What's new in this update
The appeal court overturned an earlier Pretoria High Court ruling that had backed the Zambian government's effort to repatriate Lungu's body. That reversal matters because it establishes that the family's position, and the late president's stated wishes, outranked the state's argument for an official burial in Lusaka. After the judgment, Zambian authorities said they disagreed with the outcome but would not continue pursuing the matter, effectively bringing the legal fight to a close.
The ruling also underscored how far the dispute had escalated. What should have been a private mourning process became a cross-border court fight shaped by party rivalry, questions of dignity, and disagreements over who had the moral right to represent Lungu's final wishes.
Key details
Edgar Lungu died in Pretoria at age 68 after an undisclosed illness. Court filings indicated that he did not want President Hakainde Hichilema present at his funeral and believed he would not receive a dignified send-off if the current administration controlled the ceremony. That claim became central to the family's case. Relatives argued that Lungu's personal wishes had to be respected even though he had served as Zambia's head of state.

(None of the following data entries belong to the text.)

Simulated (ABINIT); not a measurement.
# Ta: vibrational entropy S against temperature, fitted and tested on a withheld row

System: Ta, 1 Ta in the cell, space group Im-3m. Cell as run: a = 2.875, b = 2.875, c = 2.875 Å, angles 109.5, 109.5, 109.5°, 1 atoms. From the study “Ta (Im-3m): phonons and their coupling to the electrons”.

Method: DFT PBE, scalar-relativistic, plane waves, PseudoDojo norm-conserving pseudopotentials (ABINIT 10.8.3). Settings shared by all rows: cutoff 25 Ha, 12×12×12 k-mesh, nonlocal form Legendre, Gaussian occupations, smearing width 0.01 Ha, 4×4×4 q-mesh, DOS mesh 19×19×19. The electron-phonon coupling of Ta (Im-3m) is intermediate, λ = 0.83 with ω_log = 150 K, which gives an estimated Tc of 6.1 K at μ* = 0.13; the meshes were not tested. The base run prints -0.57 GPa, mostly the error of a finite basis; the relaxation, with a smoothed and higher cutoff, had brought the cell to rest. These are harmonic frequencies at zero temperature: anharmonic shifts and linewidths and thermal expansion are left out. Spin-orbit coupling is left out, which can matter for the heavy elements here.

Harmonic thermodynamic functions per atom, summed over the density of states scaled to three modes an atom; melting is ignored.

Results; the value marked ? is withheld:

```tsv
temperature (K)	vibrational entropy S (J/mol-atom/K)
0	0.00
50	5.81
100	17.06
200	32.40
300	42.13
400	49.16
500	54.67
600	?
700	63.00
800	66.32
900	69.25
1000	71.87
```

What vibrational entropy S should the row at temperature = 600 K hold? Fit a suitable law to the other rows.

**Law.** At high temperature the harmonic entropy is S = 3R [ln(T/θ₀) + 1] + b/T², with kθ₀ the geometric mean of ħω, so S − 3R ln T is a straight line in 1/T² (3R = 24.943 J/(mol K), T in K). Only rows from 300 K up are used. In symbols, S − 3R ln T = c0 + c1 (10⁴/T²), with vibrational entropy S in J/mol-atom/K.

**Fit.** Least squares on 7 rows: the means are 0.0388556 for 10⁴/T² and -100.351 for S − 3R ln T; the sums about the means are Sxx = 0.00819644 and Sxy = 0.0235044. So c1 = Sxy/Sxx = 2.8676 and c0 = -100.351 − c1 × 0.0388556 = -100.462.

The Zambian government took the opposite view. It argued that a former president belonged in a national burial framework and that the country had a legitimate interest in hosting official funeral rites. But the appeal court accepted that public office does not automatically cancel personal autonomy after death, especially when the deceased's family is aligned on the issue and can show that clear preferences existed.
Background and context
Lungu served as Zambia's president from 2015 to 2021. During those years, he repeatedly clashed with Hichilema, who was then the opposition leader. When Hichilema defeated him in the 2021 election, the rivalry did not fade. Instead, it remained one of the defining tensions in Zambian politics, shaping how supporters of both men interpreted later events.
That history explains why the burial issue became so combustible. To Lungu's family and allies in the Patriotic Front, the case was not only about funeral arrangements. It was also about mistrust of the current government and concern that a state-managed ceremony would be politically loaded. To the government, however, repatriation could be presented as a matter of national protocol, continuity, and respect for a former leader.
The dispute created visible confusion inside Zambia. Competing mourning periods, rival condolence arrangements, and conflicting public messages left many citizens watching a funeral process split between family authority and state authority. South African judges were then left to decide a case that carried emotional, constitutional, and diplomatic consequences well beyond the burial itself.
What to watch next
With the legal challenge resolved, the family is now expected to move ahead with a private burial in South Africa. That means Lungu's final resting place will remain outside Zambia, a result that is unusual for a former president and likely to remain politically sensitive.
The next issue is whether the ruling lowers the temperature between the Hichilema administration and the Patriotic Front or simply closes one chapter in a deeper feud. Lungu's supporters are likely to treat the decision as vindication. Government supporters may continue to argue that a former president should have been buried at home. Even so, the court has now set a clear endpoint: the family's legal rights prevailed, and the Zambian state has chosen not to push the matter further.
Why it matters
The ruling concludes a bitter legal and political standoff that highlights the deep-seated rivalry between Zambia's current and former administrations.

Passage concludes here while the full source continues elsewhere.